Similarly, as may be seen in the chapter on PRUDENCE,
Aristotle's theory holds it impossible to be good "without practical wisdom,"
just as it is impossible to be "practically wise without moral virtue."
Practical wisdom, Aristotle writes,
"is concerned with things human and things about which it is possible to deliberate."
Philosophical wisdom, on the other hand,
"will contemplate none of the things that make a man happy. "
To explain the difference, Aristotle uses the example of the early Greek sages.
"We say Anaxagoras, Thales, and men like them have philosophic but not practical wisdom,
when we see them ignorant of what is to their own advantage ...
They know things that are remarkable, admirable, difficult, and divine, but useless; viz.,
because it is not human goods they seek."
If "wisdom" connotes the highest form of knowledge,
then the name, according to Aristotle,
is more properly applied to speculative than to practical wisdom.
The highest form of knowledge, in his view,
is concerned with the highest objects.
Hence, he says, "it would be strange to think that ...

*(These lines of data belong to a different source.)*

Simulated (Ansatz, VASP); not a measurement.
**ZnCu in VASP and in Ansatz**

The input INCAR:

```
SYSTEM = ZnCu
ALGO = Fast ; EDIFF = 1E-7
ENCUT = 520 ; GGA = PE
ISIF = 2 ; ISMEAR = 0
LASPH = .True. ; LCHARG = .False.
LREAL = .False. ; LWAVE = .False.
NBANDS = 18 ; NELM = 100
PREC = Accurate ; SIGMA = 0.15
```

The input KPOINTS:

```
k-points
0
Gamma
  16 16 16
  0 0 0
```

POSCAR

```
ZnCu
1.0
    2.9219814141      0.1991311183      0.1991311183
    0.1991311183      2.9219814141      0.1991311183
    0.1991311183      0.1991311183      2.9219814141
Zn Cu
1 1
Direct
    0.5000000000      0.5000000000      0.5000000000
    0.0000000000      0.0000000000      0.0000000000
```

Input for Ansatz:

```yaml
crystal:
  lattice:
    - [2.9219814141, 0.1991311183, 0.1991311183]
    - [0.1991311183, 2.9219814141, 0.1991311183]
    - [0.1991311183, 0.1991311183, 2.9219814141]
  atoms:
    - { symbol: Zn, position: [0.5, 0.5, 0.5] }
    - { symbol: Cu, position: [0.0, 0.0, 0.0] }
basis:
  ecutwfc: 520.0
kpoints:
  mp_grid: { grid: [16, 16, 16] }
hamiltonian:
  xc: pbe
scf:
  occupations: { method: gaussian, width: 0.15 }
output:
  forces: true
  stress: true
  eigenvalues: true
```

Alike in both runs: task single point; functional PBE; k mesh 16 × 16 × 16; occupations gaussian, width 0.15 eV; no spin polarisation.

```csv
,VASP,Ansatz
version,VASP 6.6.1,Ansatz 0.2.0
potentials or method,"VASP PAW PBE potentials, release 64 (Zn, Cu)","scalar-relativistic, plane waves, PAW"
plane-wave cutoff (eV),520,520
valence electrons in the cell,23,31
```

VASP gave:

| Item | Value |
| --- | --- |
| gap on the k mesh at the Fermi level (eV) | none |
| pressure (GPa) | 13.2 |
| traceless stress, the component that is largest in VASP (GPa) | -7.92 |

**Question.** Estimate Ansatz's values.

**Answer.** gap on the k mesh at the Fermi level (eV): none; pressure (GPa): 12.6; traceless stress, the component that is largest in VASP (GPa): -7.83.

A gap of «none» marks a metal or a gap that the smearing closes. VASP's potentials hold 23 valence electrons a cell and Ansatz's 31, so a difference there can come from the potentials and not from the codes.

practical wisdom is the best knowledge,
since man is not the best thing in the world ...
But if the argument be that man is the best of the animals,
this makes no difference;
for there are other things much more divine in their nature than man,"
and wisdom is knowledge "of the things that are highest by nature."
When Hobbes distinguishes between prudence and sapience,
he does not assign a special object to wisdom.
"As much experience is prudence," he writes, "so is much science sapience."
It is the amount of science a man possesses, not his possession of a particular kind of knowledge,
which makes him wise.
Descartes seems to take a similar view when he says that
"the sciences taken all together are identical with human wisdom."
But for Aristotle and Aquinas,
philosophical wisdom can be differentiated from the other speculative virtues,
such as the understanding of first principles or the scientific knowledge
of the conclusions which can be demonstrated from them.
It involves them, but it is distinct from them insofar as it uses principles to demonstrate conclusions concerning the highest causes.
Wisdom can be called a science if it is understood that by reason of its object it stands at the apex of the sciences,
crowning and perfecting them.
In the opening pages of his Metaphysics, Aristotle identifies wisdom with the supreme philosophical science-
the science which investigates first principles and causes.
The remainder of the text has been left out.